Energy economics Small cities not dependent on Barnett Shale bounties

November 18th, 2008 | by mantrionline |

The booming Barnett Shale production during the past five years has been a boon to some of North Texas’ sparsely populated yet gas-rich cities, but city officials said they aren’t counting their chickens before they hatch.

Bridgeport and Decatur are prime examples of the impact an industry can have on economic and community development. The former, a city of about 5,000 residents, hit it big in the 1950s when oil and gas were discovered, but it wasn’t until Mitchell Energy & Development Corp.’s technological advancements in the late 1990s solidified the Barnett Shale as a leading play, and Wise County as a major beneficiary.

Oklahoma City-based Devon Energy Corp. purchased Mitchell Energy in 2001 for $3.5 billion, and is a major player in the Barnett Shale, largely due to the massive amount of acreage it acquired early on in the outer reaches of the shale play, in Denton, Wise and Parker counties – often known as the “core area.”

Oil and gas is big business in Bridgeport; Devon Energy employs more than 500 people in North Texas, 350 of which are in Bridgeport, according to the city manager, making it the fourth-largest employer in the city, behind the Bridgeport Independent School District. The industry as a whole provides jobs for more than 600 residents. Comparatively, the city government employs 100

residents.

Devon Energy’s employees work out of a 57,000-square-foot office center, and the company recently received “Corporate Business Leader of the Year” from the Bridgeport Area Chamber of Commerce for its contributions to the community.

Meanwhile more than 80 other companies that participate in some way in the Barnett Shale have offices in Bridgeport, including EnCana Corp. and Weatherford International Ltd.

“Historically Bridgeport has been an oil and gas community, it’s not new to Bridgeport,” said William Myers, director of the Bridgeport Economic Development Corp., the city’s economic assistance and incentive agency. “[The city] has been very active in oil since the ‘50s or before,

so definitely some of our budgets are on oil and gas

revenues.”

Wise County received $72.5 million in tax revenue stemming from Barnett Shale-related companies in 2007, second only to Tarrant County’s $112.7 million, according to a March study conducted by economist Ray Perryman, director of Waco-based The Perryman Group. Denton and Parker counties received $37 million and $22 million, respectively.

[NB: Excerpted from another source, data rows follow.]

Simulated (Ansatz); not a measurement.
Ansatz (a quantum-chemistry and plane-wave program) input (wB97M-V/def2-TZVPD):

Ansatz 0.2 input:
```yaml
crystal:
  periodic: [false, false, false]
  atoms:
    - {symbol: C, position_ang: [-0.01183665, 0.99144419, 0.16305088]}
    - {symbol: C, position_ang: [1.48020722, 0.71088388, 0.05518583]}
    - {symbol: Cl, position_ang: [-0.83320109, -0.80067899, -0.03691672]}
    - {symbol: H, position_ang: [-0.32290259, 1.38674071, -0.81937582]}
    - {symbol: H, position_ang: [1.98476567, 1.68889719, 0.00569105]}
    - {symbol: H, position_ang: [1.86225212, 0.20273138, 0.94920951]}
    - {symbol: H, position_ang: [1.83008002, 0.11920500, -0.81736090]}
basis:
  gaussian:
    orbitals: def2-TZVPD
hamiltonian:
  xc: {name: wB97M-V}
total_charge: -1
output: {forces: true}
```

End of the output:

Wise County has a population of about 57,600, according to the U.S. Census Bureau’s 2007 estimates. That’s less than 4 percent of the population of Tarrant County, yet it still receives more than 64 percent of the revenue Tarrant County does.

Times are good, but Myers said the city recognizes the cyclical nature of the industry – boom and bust and boom again.

“The Barnett Shale has been nice to the city of Bridgeport,” he said, “but by no means do we budget the majority of that revenue because we’ve seen increases in recent years. We budget very conservatively … Bridgeport has experienced an oil bust before, and we hope that the Barnett Shale is a different.”

Less than 50 percent of the gas money Bridgeport expects to receive in 2008 is budgeted toward projects, he said. In that way, unexpected drops – such as the past few months’ 50 percent plunge in natural gas prices – don’t tamper with city budgets or impede development – what Myers describes as a built-in “allowance for a downturn.”

“Drilling a well in Fort Worth is significantly more expensive than drilling a well in the country, and getting the pipeline access to that well is significantly less expensive in the country, so operators are better at turning a profit,” Myers said. “Since the price of gas has gone down, I’m sure there are some of those expensive wells that aren’t going to be produced. But the threshold for profit is a lot lower in the rural setting.”

About 10 miles east, Decatur similarly has benefitted from oil and gas drilling, but City Manager Brett Shannon said he hasn’t let it become the leg that keeps the table standing.

The total net taxable value within the city limits is $562 million; of that amount, between $35 million and $40 million is oil- and gas-related, he said.

“It’s great when things are going good, but you’ve got to be careful when things go bad,” Shannon said in reference to revenue it receives from industry-related activities. “If oil really does go into a slump, I [will] hardly notice it because my construction is up. But that doesn’t mean there won’t be some indirect effects … Strictly from a property tax standpoint I’m a little more diversified than others.”

All revenue earned from the industry goes into a street-improvement fund, so the city is “able to do street work without solely depending on tax dollars for the funding,” he said.

Recently, the city leased 20 acres of its wastewater plant site for drilling.

“It’s a nice check,” Shannon said of the royalty earnings.

The city of Weatherford also experienced a significant increase in oil and gas revenue. The city received $7.3 million in 2006 from mining/quarrying/oil and gas extraction-related activities, according to the Texas state comptroller’s office. Weatherford earned $30.4 million in 2007, a 318 percent increase in one year.

The Mansfield Independent School District was impacted in a different way by natural gas drilling.

The district had hoped to build several new schools to handle its booming population, but with the current glut of houses, many subdivisions have been canceled, and most of the land is set for natural gas drilling, according to news reports. Those new schools subsequently were shelved.

Still, the revenue Mansfield might earn from drilling could benefit it in the same way drilling impacted Bridgeport and Decatur.

While the money from natural gas drilling may line the cities’ pockets, Myers said it’s a different fact that impacts the city in a more positive way.

“Everybody always looks at the money, but the people who are related to the oil and gas industry, from the management down to the worker, are in the community,” Myers said. “In the big communities they might get washed out, but in the smaller communities … you know who they are, they’re wearing the EnCana hats or the Devon hats.”